However such meters are expensive, costing around $300-$400 to install.[43] Retail is notoriously the least profitable of the four electricity businesses. The net retail margin from an average domestic electricity customer is basically between three and six per cent of the total bill,[44] or $50 per customer per annum.[45] Installing time-of-use meters across the board simply was not economic for ECs which would not easily recoup the expense with retail profit.[46] Similarly, consumers would not easily recoup the cost of such meters by potential savings they could make from competition.[47] This was the biggest barrier to retail competition identified by most government advisors.[48] This problem was addressed by exhorting the industry to develop deemed profiling, which uses agreed statistical profiles to estimate the load share of individual customers. Profiling has been in use since 1 April 1999.

Residual problems of weak domestic retail competition were also addressed by allowing Contact and the three new SOE generators to enter the retail market for the first time.

Thirdly, there was a smaller but still significant problem related to the valuation methodology for lines businesses. The profits of a monopoly lines business are informally meant to be in line with the value of its asset base. However, there were concerns that under the prevailing system, ECs were able to artificially undervalue their assets and thus extract monopoly profits. This problem was addressed by the Ministry of Commerce introducing a new valuation handbook in May 1999.[49]
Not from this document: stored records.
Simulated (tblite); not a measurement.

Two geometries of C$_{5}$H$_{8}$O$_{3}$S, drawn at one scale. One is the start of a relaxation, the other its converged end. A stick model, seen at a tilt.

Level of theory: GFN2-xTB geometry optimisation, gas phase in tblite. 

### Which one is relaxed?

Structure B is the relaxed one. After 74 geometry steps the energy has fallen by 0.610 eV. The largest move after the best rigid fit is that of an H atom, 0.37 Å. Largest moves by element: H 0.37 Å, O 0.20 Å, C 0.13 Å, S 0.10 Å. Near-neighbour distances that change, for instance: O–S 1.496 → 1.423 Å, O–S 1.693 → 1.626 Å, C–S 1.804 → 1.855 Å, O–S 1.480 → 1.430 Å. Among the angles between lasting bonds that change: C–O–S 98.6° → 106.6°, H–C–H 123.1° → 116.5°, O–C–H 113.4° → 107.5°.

Fourthly, there were too many ECs operating in small areas. This number steadily dropped following the 1987 reforms but was still too high. Greater efficiencies would be achieved through mergers or amalgamations. This problem was not directly addressed. It could be argued that it was indirectly targeted by some of the other measures such as the threatened price control and (in the retail industry) the ownership split. However it is fair to say that industry rationalisation was a hoped for side effect, rather than a primary aim, of the reform measures as a whole. In fact, since the 1998 reforms, the total number of electricity companies has increased.

D 1998: Specific Policy Problems Requiring Ownership Split

The ownership split was introduced to cure the main problem in the distribution/retail side of the industry: a lack of domestic competition. As noted above, competition was in truth prevented by inadequate technology. Until deemed profiling was developed in 1999, there was no cost-effective ability to compete for low-value customers.

However the Government was also concerned about certain largely theoretical problems inherent in integrated lines/supply businesses. The basic concern is easy to state: ECs were composed of two (and sometimes three) related businesses: a lines business, which is a natural monopoly in that it would ordinarily be inefficient for a competitor to duplicate the local network; and a retail and sometimes a generation business, which are potentially competitive. The Government was concerned about the problems created by leaving both the natural monopoly and the potentially competitive businesses in a single entity. These problems are conveniently listed in a host of government discussion papers on this issue. Integrated lines/supply ECs are said to have incentives to:[50]

(1) charge monopoly rents for use of their lines;
(2) cross-subsidise costs of their retail or generation businesses with profits from their lines businesses, thus providing anti-competitively low-cost services or funding inefficient generation; and
(3) restrict competitor access to their lines.

The main concerns were therefore threefold: the potential for monopoly rents, cross-subsidisation and restricted access.[51]

The point of this part is to isolate problems the ownership split could conceivably fix from those which were targeted by other means. The reason for the ownership split was simply to fix the three concerns above.

III GOVERNMENT REASONING

The Government was not short on advice as to how to deal with these three issues. Reporting to it were two government departments, Treasury and the Ministry of Commerce (Commerce); an interdepartmental body, the Officials Committee on Energy Policy (OCEP);[52] and a number of private consultants. A huge volume of options, arguments, pros and cons were produced over about eight months. There are two very interesting features about this wealth of advice. The first is that it was all largely in agreement. The second is that the Government chose to ignore it.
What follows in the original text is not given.